Amid slowdown, govt announces a slew of measures to boost economy

Sitharaman announces steps to push up demand, particularly in the auto sector

Finance Minister Nirmala Sitharaman with Finance Secretary Rajiv Kumar during a press conference in New Delhi | PTI Finance Minister Nirmala Sitharaman with Finance Secretary Rajiv Kumar during a press conference in New Delhi | PTI

In what seemed like the first instalment of the government’s stimulus package to revive the sagging Indian economy, Finance Minister Nirmala Sitharaman on Friday took some steps to push up demand, particularly in the automobile sector seen to have been worst hit by its sheer volume. The ban on purchase of new vehicles by the government departments was lifted, and it seems likely ministers and officers will soon have gleaming new vehicles.

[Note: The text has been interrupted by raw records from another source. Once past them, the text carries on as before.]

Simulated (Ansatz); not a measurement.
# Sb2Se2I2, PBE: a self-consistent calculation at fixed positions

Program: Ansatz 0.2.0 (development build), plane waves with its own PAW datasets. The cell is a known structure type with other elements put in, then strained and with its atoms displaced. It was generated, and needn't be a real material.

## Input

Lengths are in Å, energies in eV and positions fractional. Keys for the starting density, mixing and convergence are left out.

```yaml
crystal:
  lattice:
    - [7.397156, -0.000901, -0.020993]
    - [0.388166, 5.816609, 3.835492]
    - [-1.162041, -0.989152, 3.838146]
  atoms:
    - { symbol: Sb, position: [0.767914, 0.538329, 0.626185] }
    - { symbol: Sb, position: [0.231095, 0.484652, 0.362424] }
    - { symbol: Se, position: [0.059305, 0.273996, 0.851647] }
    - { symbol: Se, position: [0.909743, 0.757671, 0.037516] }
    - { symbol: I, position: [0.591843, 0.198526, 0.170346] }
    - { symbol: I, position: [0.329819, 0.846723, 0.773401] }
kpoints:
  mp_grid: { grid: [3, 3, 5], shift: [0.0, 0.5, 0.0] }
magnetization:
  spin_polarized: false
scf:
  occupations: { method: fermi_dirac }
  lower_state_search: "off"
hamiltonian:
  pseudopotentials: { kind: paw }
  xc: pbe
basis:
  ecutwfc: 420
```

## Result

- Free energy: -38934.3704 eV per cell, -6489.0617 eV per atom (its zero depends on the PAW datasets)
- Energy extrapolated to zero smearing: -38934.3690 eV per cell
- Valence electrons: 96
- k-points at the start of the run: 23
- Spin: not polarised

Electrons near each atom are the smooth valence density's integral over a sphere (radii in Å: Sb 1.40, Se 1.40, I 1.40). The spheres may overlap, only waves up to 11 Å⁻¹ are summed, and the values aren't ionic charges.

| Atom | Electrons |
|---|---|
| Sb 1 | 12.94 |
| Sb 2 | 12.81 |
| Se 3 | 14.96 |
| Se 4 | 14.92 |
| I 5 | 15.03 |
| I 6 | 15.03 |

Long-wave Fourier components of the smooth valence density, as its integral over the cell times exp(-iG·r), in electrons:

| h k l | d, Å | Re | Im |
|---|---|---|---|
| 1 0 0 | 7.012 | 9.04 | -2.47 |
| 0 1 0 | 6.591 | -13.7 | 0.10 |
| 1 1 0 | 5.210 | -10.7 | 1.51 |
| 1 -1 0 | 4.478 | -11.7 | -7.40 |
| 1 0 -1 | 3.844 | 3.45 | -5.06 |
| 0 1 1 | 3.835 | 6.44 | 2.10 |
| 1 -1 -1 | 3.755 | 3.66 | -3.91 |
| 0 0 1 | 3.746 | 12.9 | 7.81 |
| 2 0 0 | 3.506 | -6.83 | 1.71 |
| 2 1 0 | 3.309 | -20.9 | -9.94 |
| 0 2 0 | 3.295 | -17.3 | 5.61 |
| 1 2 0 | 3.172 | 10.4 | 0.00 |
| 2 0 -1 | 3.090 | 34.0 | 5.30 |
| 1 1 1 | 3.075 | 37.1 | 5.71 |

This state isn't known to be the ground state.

Another instalment is expected to come soon, and specifically address the infrastructure sector. And many sectors will obviously have to wait for their turn.

Sitharaman announced the release of funds—Rs 70,000 crores—through the public sector banks besides additional lending and liquidity of Rs 5 lakh crore as upfront capital, saying this would benefit the corporates, retail borrowers, MSMEs and small traders, among others.

The minister appears to have conceded to the demands of the captains of industry who had pitched for a roll back of the income tax and cess on the super rich with  incomes over Rs 5 crore a year and Rs 10 crore a year, and the criminalisation of violation of CSRs. These were a part of Budget 2019-20 of last month. However CSR violations will be treated as civil liability and corporates have been provided revised orders granting time for completing ongoing projects as part of their CSR obligations.

Among other measures to stimulate the economy is the directive to banks to effect timely rate cuts and thus pass the RBI cut to benefit all borrowers, as well as make working capital loans for industry cheaper. This is expected to provide credit not only for the purchase of white goods and automobiles, but also homes, and thus impact the flagging realty sector. Loan applications will be available online, adding a step to track transparency and accountability. PSBs have also been directed to return loan documents within 15 days of loan closure, in order to benefit those who have mortgaged assets.

Private savings and private investments had shrunk, and the capital market had also taken a hit. Sitharaman’s announcement of relief from enhanced surcharge on capital gains in the long term as well as short term is aimed at boosting public investment in the capital market. This was also a part of the recent budget.

The minister  also withdrew the angel tax provisions for startups and their investors, again a part of Budget 2019. Going a step further, she said a dedicated cell had been set up under the Central Board of Direct Taxes to assess issues concerning startups, and they have been promised a quick, time-bound solution to these issues.

There has been no immediate response to Sitharaman's announcements, and it is likely that many sectors may say they have not been included in the first list of stimulus.

As it stands today, this is unlikely to stimulate investments in MSMEs which, however, may be offered credit. Equally how this will push up rural demand without a roadmap of how rural incomes will be enhanced.